It has emerged that China’s largest distressed asset management company was paying significantly less for newly added distressed debt assets in 2018 than it had been the previous year.
Data compiled by Moody’s show that Huarong Asset Management Company, the country’s largest state-backed asset management firm, recorded acquisition costs of 199.4 billion yuan ($28.8 billion; €25.7 billion) for these assets for 2018. This represented a sharp drop on the 408 billion yuan recorded in 2017.
The decrease suggests one of two developments: that the company has cut back on its core business of acquiring banks’ distressed asset portfolios; or that the primary sellers of NPL portfolios have significantly reduced their prices.
Industry sources have said the pricing levels of Chinese bank NPL portfolios have been high in recent years. Gregory Ritchie, a co-founder and managing principal at LVF Capital, told Private Debt Investor: “It [the high pricing level] is primarily because of the AMCs’ low cost of capital compared to private capital and [because of] some aggressive buyers both onshore and offshore.” Ritchie believes the lower acquisition costs are the result of distressed asset management companies pulling back on their core business activity.
It is understood that Orient Longxin Capital, the manager co-founded by LVF Capital, purchased at least one China bank NPL portfolio from Huarong AMC. The portfolio was originated in Hunan province in southern China.
According to company disclosures, LVF Capital in 2017 launched a $500 million closed-end China distressed debt fund, Orient Longxin Fund I. Its strategy includes investments in distressed real estate assets.
Other industry participants believe the fall in the amount of NPLs acquired by Huarong is related to the impact of ongoing investigations. Reuters reported in January that Chinese prosecutors had ordered the arrests of four former senior executives at the company’s subsidiaries. Huarong did not respond to our requests for comment on the report.
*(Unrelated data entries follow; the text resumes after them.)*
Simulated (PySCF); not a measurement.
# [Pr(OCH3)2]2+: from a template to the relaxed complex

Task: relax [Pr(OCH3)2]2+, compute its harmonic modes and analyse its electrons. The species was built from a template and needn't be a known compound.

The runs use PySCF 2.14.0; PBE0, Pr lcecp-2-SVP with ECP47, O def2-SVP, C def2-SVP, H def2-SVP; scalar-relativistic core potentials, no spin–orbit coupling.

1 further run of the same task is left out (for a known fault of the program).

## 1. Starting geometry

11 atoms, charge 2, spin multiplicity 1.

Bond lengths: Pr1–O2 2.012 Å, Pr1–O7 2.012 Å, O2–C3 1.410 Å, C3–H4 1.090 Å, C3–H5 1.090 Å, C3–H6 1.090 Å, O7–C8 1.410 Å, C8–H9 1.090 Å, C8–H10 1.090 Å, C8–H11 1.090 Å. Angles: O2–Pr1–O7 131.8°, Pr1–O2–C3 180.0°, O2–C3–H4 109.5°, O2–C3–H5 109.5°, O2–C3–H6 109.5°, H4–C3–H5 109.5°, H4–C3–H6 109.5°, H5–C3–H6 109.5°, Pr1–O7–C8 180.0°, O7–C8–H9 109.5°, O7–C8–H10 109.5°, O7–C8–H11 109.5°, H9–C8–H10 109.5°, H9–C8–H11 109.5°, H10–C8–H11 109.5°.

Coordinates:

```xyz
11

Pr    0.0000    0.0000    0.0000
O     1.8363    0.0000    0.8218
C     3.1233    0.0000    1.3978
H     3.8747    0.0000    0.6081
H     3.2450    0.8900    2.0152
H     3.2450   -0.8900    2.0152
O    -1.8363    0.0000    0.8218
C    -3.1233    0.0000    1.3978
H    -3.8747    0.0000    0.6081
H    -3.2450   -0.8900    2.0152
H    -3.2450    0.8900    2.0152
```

Sean Hung, a Hong Kong-based vice-president and senior analyst at Moody’s, told PDI: “In 2018, the acquisition cost of newly added distressed debt assets by Huarong AMC substantially declined. It could indicate that the company’s activities in the distressed debt management market or acquiring the bank NPLs was affected by the investigations into its senior management and restructuring.”
Another industry source who preferred not to be named said buyers’ sentiment had changed over the past year: “Some onshore NPL investors are turning more cautious.” The source added that their team had also looked at a few potential purchases but decided not to proceed with them.
Among private debt managers in China, Bain Capital Credit has purchased NPL portfolios from Huarong AMC that were originated in the central province of Hubei, as reported by PDI. A Hong Kong-based spokeswoman for Bain Capital Credit declined to comment on the investigations or their implications for other AMCs’ decisions.
The Moody’s data also suggested that provincial banks have been rapidly emerging into the country’s NPL market over the past year. The rating agency said in the report, published on 11 June, that there were more than 50 provincial-level licensed distressed AMCs, most of which had been created over the previous three years.
It added that the China Banking and Insurance Regulatory Commission would further encourage smaller rural and city commercial banks to recognise and dispose of their problem loans after the country’s National Audit Office highlighted a surge in bad debt at small banks in April.
The rise in the recognised volume of NPLs is in part the result of a regulatory requirement, introduced in February 2018, whereby loans that are overdue by more than 90 days have to be downgraded to the status of ‘non-performing’. Research by EY into publicly listed state-owned banks showed that some had disclosed higher loan loss provisions in their annual reports as a result.
In fact, official data showed that the amount of NPLs held by China’s commercial banks had surpassed 2.16 trillion Chinese yuan at the end of March – the highest level since 2003.
Given the sheer size of the NPL market in China, some Chinese distressed debt investors have been relying on their partnerships and relationships with domestic loan-servicing companies that have strong relationships with provincial AMCs.
Offering his view on specific provincial jurisdictions and performance indicators for NPL buyers, Ritchie said there are legal risks associated with servicing loans originated at a local level within China. “As a fund, we act as a master servicer, and we do need a local team for local loans,” he added.
Another investor in Chinese NPLs added that it was important to have strong working relationships with loan servicers in specific provinces and align economic interests with compliance requirements.